Games

'Orcs Must Die 3' Review: Sometimes More of the Same Is a Blessing

Forty hours of pure enjoyment in a video game is rare.
OMD

Orcs Must Die 3, like all previous Orcs Must Die games, centers on killing orcs and other sundry fantasy creatures. They spill out from entry points and the player has to place traps along their route in order to kill them before they enter the mystical Rift that connects the human world with the rotted one that’s full of orcs. It’s simple tower defense. It is one of the best video games I have ever played.

Advertisement

I have a strange relationship with the Orcs Must Die franchise. I think they are beautiful and exquisite operation machines, the thing of pulse-pounding action that every blockbuster action game wants me to think it is. They reward planning and, at the same time, quick thinking and skill. To me, they induce an absolutely ideal biochemical cocktail. But I also do not linger on them. I play them once, and do some co-op play, and then I am out. I don’t linger, and if I had to dig, I would assume that is because some part of me doesn’t want to run the magic out.

I’ve put about 20 hours into Orcs Must Die 3, and that’s enough time to play through both the base and expansion campaigns and dip into some of the bonus modes like Scramble and Endless. I am still hankering to play more, meaning that I might double my time here before losing interest, and that’s praise. Forty hours of pure enjoyment in a video game is rare for me, especially ones that boast about lengths longer than that to finish the plot or main content.

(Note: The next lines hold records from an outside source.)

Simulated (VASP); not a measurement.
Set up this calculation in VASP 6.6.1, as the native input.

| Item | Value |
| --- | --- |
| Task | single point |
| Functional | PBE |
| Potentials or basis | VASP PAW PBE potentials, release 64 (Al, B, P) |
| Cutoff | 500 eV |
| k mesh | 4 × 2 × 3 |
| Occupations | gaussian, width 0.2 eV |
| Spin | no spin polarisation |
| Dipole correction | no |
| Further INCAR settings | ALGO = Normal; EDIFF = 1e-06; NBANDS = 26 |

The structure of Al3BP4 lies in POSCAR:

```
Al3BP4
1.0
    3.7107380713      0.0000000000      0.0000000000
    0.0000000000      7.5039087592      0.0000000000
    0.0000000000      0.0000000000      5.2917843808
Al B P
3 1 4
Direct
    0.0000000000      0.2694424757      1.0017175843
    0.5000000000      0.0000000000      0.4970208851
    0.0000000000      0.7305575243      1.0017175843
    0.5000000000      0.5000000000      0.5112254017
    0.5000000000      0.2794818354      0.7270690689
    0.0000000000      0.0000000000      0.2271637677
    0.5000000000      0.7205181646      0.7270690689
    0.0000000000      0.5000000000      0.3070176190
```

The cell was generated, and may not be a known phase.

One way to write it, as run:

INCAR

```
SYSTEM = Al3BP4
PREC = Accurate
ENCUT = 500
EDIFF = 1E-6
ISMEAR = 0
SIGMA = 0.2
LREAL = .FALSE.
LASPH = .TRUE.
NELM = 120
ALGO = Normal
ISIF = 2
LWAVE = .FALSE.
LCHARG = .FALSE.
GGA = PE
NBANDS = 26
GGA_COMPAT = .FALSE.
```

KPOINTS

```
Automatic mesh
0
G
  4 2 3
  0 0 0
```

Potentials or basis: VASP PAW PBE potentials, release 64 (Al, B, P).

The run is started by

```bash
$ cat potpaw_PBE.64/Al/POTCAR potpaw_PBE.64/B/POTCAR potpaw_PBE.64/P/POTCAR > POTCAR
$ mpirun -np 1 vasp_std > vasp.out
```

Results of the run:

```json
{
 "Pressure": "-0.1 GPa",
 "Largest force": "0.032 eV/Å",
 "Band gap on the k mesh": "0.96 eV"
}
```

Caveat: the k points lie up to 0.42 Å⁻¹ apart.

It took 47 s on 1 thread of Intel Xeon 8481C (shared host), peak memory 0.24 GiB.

The real meat-and-potatoes of these games is their traps and how they fit into their levels. As you progress through the game, you have to constantly figure out new ways to impede orcs from getting into your Rift, and the design of specific levels will often throw a wrench into the gears of your tried-and-true strategy. Dependency on ceiling traps, like a swinging mace, will stop working when you’re having to route enemies through the open air. Enemies like gnolls will ignore routing barricades to destroy placed archers, foiling the best laid plans. Heavy enemies like trolls and ogres cannot be flipped off the edge of the map using a spring trap. Each level, and each part of that level’s architecture, puts bounds on how you have to prepare for wave after wave of orcs.

Advertisement

As for other modes, the classic Endless mode makes another appearance here, giving you wave after wave of enemies until they overwhelm your paltry defenses. This mode can be dangerous⁠—my co-op partner and I played one level for nearly three hours, constantly seeing if we could get through yet another wave of ever-more-tough creatures, to the point where our hands were cramping and our pretty powerful gaming PCs were dropping down to 20 frames per second due to how many enemies were on the screen. We did, briefly, become the 4th best players of that level worldwide. It was not worth it.

A new mode, Scramble, is the roguelikeification of Orcs Must Die. Players have a single stockpile of Rift points that they must protect across five levels, and at each step they must choose new buffs (like more damage from their weapons) against debuffs (like making trap costs go up). It is a very good way to spend an hour, and making hard choices about how debuffs is a good way to figure out your own strengths and weaknesses in the game. 

This game also adds a new level type to the Orcs Must Die world, called War Scenarios, and I am sorry to report that they are serious misses. The idea here is to give you massive levels with much larger traps that will allow you to deal with an entire army coming at you, but all of these levels are more easily managed using the old and best ways: cramming many enemies into a corridor and doing a lot of damage to them. For the most part, they don’t have any kind of “epic feel,” and instead just feel like really long levels.

omd2.jpg

Overall, though, the gameplay that Orcs Must Die 3 is something I find extremely fulfilling. I am not really a tower defense person, and I find games about problem solving and execution, like the Zachtronics catalog, to be in an entirely different universe from what I enjoy. But there is something about creating a world of tar that these nearly-AI-less creatures have to pathfind through en masse that really gives me a sense of delight. After all, this game is functionally just about exploiting AI pathfinding, and the extreme ways that you can accomplish this with freezing traps, springloaded barriers, or the dozens of other traps, weapons, and trinkets has a constant novelty to it. “I wonder if we could…” is the beginning of a lot of sentences while playing any Orcs Must Die game.

The “we” here is critical, too, because I played 85 percent of Orcs Must Die 3 in co-op mode. I wanted to do this, of course, and the previous games were always better with a pal, but Orcs Must Die 3 actually makes it feel like a second player is necessary for some levels. I had an extremely difficult time playing some of the mid-game levels solo from a purely numerical point of view. There was less money to go around to cover more ground, and it was stressful and required pinpoint cleanup shooting in a way that co-op simply did not.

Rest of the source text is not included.